The NAHB/Wells Fargo Housing Market index gained to 37 this month from 35 in July, the group said in a statement, topping economists' expectations for it to hold steady with last month.
It was the highest level since February 2007 and the fourth month in a row sentiment has improved. The index has surged by more than 20 points since last summer.

In a separate report, the Commerce Department reported that  new permits for building homes rose 6.8 percent in July to a 812,000 unit pace, the highest rate since August 2008.
In another positive sign for housing, the University of Michigan's U.S. Consumer Sentiment Index improved in early August to its highest level in three months.

Layer upon Layer, economic news keeps stacking up to support a stronger housing market.

Monday, August 13, 2012


Finally, it is time to buy a house:

Buying real estate is a good long-term investment for many reasons, some of which have only become apparent in recent weeks.

Making sense of the story
  • Housing prices rose sharply in May compared with April.  The S&P/Case-Shiller Index, a closely watched real estate index, rose 2.2 percent in 20 of the nation’s big cities.  Prices rose more than 3 percent in Chicago, Atlanta, San Francisco, and Minneapolis.
  • Nationally, the increase was the first in seven months.  More importantly, the increase matched other data and evidence this spring that foreclosures slowed and inventories were shrinking.  Economics suggests that as the supply of distressed property slows, buyers will be forced into higher-price properties.
  • In addition, interest rates on 30-year fixed mortgage have tumbled below 3.5 percent.  For those who can get credit, these aren’t just historically low rates; they are one-sided deals tilted toward borrowers.
Housing starts also rose in June, and for those who can afford to invest in property, rents continue to rise.  Prices are at a 10-year high.  Real estate website Trulia found that it is cheaper to buy than rent in each of the nation’s 100 biggest metropolitan areas.

Friday, August 10, 2012

In most of U.S., buying beats renting after only three years:

Zillow analyzed the "breakeven horizon" in more than 200 metros and 7,500 U.S. cities to determine how many years it would take before owning a home becomes more financially advantageous than renting the same home. In more than three-quarters (75 percent) of metros analyzed, a homeowner would break even after three years or less of owning a home.
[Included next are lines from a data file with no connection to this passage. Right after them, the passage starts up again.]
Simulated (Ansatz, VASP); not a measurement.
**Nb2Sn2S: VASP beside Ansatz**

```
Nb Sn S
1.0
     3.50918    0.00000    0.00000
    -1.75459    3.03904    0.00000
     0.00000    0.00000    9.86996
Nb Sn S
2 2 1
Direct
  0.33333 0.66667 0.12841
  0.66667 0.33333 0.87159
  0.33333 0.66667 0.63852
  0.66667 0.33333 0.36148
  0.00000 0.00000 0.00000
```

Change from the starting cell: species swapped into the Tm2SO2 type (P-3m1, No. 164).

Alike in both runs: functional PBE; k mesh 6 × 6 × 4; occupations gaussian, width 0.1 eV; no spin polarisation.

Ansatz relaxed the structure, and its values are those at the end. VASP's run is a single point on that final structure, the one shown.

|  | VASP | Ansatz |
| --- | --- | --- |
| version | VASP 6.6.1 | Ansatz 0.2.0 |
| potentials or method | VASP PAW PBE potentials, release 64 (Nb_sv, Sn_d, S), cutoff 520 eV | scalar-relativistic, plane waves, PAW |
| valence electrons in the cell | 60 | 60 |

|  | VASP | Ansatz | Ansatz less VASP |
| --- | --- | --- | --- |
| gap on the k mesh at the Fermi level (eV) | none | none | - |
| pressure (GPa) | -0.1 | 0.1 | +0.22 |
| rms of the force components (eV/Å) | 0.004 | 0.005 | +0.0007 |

All possible costs associated with buying and renting were incorporated into the analysis, including down payment, mortgage and rental payments, transaction costs, property taxes, utilities, maintenance costs, tax deductions, and opportunity costs, while adjusting for inflation and forecasted home value and rental price appreciation.

In some metro areas where home values fell dramatically during the housing recession, home buyers break even after less than two years of owning a home. The Miami-Ft. Lauderdale metro is among the most favorable for buying, with homeowners breaking even after only 1.6 years of living in the home.  However, in the San Jose metro, where home values are among the highest in the nation, a buyer must commit to living in their home for 8.3 years before they will break even.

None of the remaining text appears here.